Most of us aren’t likely to betray anyone to a death squad. But as we meditate on the events of the Passion, we might reﬂect on the times we’ve betrayed a trust, the times we’ve talked about someone behind their back, the times we’ve stayed silent when a friend has been ridiculed. Resolve to keep silent when tempted to gossip and to speak out when others are gossiping. That sounds like a challenge, doesn’t it? It is. Pray for the grace to meet it.
—from the book The Hope of Lent: Daily Reflections from Pope Francis by Diane M. Houdek
The world contains only one thing that is truly novel: forgiveness. And this is the message of the resurrection. Everything else is like the words of an old song repeating itself endlessly over and over again. There is normally only one song that gets sung: the song of betrayal, hurt, resentment, and non-forgiveness. That pattern never changes. There is an unbroken chain of unforgiveness, resentment, and anger stretching back to Adam and Eve.
We are all part of that chain. Everyone is wounded and everyone wounds. Everyone sins and everyone is sinned against. Everyone needs to forgive and everyone needs to be forgiven.
—from the book The Passion and the Cross by Ronald Rolheiser
In the Our Father we say: “Forgive us our debts as we forgive our debtors.” This is an equation. If you are not capable of forgiveness, how can God forgive you? The Lord wants to forgive you, but he cannot if you keep your heart closed and mercy cannot enter. One might object: “Father, I forgive, but I cannot forget that awful thing that he did to me….” The answer is to ask the Lord to help you forget. One must forgive as God forgives, and God forgives the maximum.”
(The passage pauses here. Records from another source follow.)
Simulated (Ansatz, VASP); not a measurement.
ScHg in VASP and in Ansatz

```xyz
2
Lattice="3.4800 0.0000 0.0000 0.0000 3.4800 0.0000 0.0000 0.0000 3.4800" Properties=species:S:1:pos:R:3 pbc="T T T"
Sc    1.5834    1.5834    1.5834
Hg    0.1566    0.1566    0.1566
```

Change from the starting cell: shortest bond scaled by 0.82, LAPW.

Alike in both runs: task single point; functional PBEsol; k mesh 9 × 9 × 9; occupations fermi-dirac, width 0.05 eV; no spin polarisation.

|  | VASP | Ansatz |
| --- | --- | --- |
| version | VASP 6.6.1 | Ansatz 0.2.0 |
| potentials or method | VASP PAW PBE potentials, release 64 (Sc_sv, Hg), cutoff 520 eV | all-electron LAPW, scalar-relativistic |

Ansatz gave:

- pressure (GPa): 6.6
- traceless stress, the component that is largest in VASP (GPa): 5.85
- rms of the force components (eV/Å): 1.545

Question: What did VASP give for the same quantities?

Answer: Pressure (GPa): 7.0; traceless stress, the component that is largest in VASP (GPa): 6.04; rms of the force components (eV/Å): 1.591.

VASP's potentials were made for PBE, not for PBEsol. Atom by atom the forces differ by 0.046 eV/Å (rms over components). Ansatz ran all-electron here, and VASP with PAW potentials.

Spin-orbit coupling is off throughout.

—Pope Francis, as quoted in the book The Hope of Lent: Daily Reflections from Pope Francis by Diane M. Houdek
This affirmation came to me this morning from the Franciscan Dominicans. It was sent as a reflection to focus on during this lent season. It was ironic since for lent I have made the decision not only to pray for the people who have hurt me but for the ability to forgive them as well as forgive myself and have the strength to finally put the past behind me.
My father passed away on September 14, 2011. My life changed forever that day. That day my heart broke in a million pieces. Since then I have been on a journey that I wouldn’t wish on my worst enemy. I have tried very hard to put the pieces of my heart back together, however this has proved to be a difficult task. They say you attract what you put out. I suppose this is true. When you have a broken heart you become a magnet to attracting more people in to your life who are all to willing to break your heart and bring more sorrow. That’s what happened to me.
The good news is I’ve finally recognized this and I’m eager to move on and put the pieces of my life back together. I’m tired of being sad. I’m tired of being angry. I’m tired of waiting for an apology that will never come. I’m tired of just being tired and I’m tired of trying to change the past instead of trying to change my future.
The next 40 days I will pray asking god to heal my heart. I’ll pray for the strength to forgive the people that brought me so much pain and succumb to forgetting the past that has led me down this painful road. And yes, I will be praying for the people who broke my heart. I know it will be a difficult task but a necessary task for sure. After all, how can I ask for forgiveness when I can’t offer forgiveness myself.
They say it takes 28 days to form a habit. I’m hopeful that in 28 days I’ll develop a habit of forgiveness and finally find the peace and joy I’ve been searching for and spend the last 12 days of lent living a life free of the negative emotions that have held me hostage and replace that with hope for a brighter future as I close the door of my past once and for all.